Flamenco (Spanish pronunciation: [flaˈmeŋko]), in its strictest sense, is an art form based on the various folkloric music traditions of southern Spain, developed within the gitano subculture of the region of Andalusia, but also having a historical presence in Extremadura and Murcia. In a wider sense, it is a portmanteau term used to refer to a variety of both contemporary and traditional musical styles typical of southern Spain. Flamenco is closely associated to the gitanos of the Romani ethnicity who have contributed significantly to its origination and professionalization. However, its style is uniquely Andalusian and flamenco artists have historically included Spaniards of both gitano and non-gitano heritage.
The oldest record of flamenco music dates to 1774 in the book Las Cartas Marruecas by José Cadalso. The development of flamenco over the past two centuries is well documented: "the theatre movement of sainetes (one-act plays) and tonadillas, popular song books and song sheets, customs, studies of dances, and toques, perfection, newspapers, graphic documents in paintings and engravings. ... in continuous evolution together with rhythm, the poetic stanzas, and the ambiance.”

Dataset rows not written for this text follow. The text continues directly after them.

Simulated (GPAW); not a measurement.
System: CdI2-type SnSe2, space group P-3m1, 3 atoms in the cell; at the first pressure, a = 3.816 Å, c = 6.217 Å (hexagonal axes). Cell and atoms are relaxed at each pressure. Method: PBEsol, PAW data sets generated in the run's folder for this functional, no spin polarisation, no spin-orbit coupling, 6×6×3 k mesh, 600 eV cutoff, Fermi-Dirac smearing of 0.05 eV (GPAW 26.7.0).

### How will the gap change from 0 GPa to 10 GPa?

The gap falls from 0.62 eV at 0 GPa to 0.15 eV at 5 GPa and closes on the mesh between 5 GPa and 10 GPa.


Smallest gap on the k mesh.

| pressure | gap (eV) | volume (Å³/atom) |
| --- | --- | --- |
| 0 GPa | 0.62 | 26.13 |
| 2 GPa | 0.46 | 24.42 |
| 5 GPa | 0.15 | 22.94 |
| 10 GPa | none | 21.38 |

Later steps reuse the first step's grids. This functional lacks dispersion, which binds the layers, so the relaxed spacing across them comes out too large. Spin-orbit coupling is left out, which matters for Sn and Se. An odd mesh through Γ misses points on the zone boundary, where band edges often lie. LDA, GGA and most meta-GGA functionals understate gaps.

Flamenco is rooted in various Andalusian popular musical styles, although its origins and influences are the subject of many hypotheses which may or may not have ideological implications and none of which are necessarily mutually exclusive. The most widespread is that flamenco was developed through the cross-cultural interchange among the various groups which coexisted in close proximity in Andalusia's lower classes, combining southern Spain's indigenous, Byzantine, Moorish and Romani musical traditions.
On 16 November 2010, UNESCO declared flamenco one of the Masterpieces of the Oral and Intangible Heritage of Humanity.